YES on ESAs: A private school environment is better for some

by Richard R. Becker
There are some people who have the misconception that the Education Savings Account (ESA) Program in Nevada will somehow only help wealthy families. This isn’t our experience.
We, like many families, make as many sacrifices as we can to send our children to the schools of our choice. We do it because all children are different. We know this to be true because our son attended public school for his entire career and it was mostly fine for him, but our daughter is different in that she performs her best in a different environment.
Knowing this, most of her education has been in a home school or private school environment. She is currently in fifth grade and was headed for Faith Lutheran Middle School & High School next year. However, the failure of our legislature to act in favor of ESAs last year has put this school out of reach.
You see, as children get older, education budgets don’t always keep pace with the cost of tuition. Funding ESAs now would have helped offset the growing gap between our education budget and the cost of tuition, ensuring our daughter could have continued on the path she has worked so hard to obtain.
We now have to scramble to find other education options for her. We are hoping to “win the lottery” and be accepted into a charter school or find an alternative private school within our very tight budget to attend for a few years until ESA funding is resolved. The process has created an air of uncertainty and anxiety around education for the first time in her life.
What troubles me the most about this, as someone who teaches educational outreach classes at the University of Nevada, Las Vegas, is that educational success is often dictated by the right environment for the student and developing their love for education, unhindered by negative emotions. As educators, we want students to both be challenged and challenge themselves while experiencing a sense of anticipation and excitement in their accomplishment. It’s how they all develop a love of learning.

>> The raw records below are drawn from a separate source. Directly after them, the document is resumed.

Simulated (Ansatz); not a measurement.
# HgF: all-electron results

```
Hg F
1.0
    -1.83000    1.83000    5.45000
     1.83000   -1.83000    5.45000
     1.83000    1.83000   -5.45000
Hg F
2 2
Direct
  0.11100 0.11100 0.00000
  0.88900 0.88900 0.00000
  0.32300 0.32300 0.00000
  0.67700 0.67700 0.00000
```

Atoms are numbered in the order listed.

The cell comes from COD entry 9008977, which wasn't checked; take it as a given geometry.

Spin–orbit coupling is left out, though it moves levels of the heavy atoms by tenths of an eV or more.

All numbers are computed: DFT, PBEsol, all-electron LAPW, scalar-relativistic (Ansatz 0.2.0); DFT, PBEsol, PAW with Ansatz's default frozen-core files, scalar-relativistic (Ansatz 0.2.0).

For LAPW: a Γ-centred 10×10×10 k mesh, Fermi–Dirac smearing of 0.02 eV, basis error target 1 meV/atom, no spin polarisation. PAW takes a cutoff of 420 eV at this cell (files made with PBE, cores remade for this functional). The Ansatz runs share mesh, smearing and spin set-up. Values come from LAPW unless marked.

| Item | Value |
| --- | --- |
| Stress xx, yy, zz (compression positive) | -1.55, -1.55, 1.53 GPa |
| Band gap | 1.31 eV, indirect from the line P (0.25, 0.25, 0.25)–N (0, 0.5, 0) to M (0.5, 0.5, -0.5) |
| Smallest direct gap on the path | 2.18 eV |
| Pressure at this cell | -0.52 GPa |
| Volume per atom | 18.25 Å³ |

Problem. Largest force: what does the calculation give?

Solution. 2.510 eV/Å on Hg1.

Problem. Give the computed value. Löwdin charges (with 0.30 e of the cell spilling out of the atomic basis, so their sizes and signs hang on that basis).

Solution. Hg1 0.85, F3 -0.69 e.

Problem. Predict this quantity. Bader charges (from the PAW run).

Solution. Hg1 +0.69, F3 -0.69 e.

For this reason, I am hoping you listen to the voices of parents all across our state who support ESAs. They know what is best for their children. Finding an alternative source of funding to make ESAs a reality is more than the right thing to do, it is a critical step toward improving the education system in our state and will also assist in freeing up educational funds and reducing class sizes at public schools.
ESAs are a win-win in that they will support a life-changing program that provides children the opportunities they deserve to succeed. And as they succeed, they will be better prepared and more likely to pursue degrees and contribute to our communities as tomorrow’s leaders, teachers, doctors, engineers, artists, and whatever else they might dream up.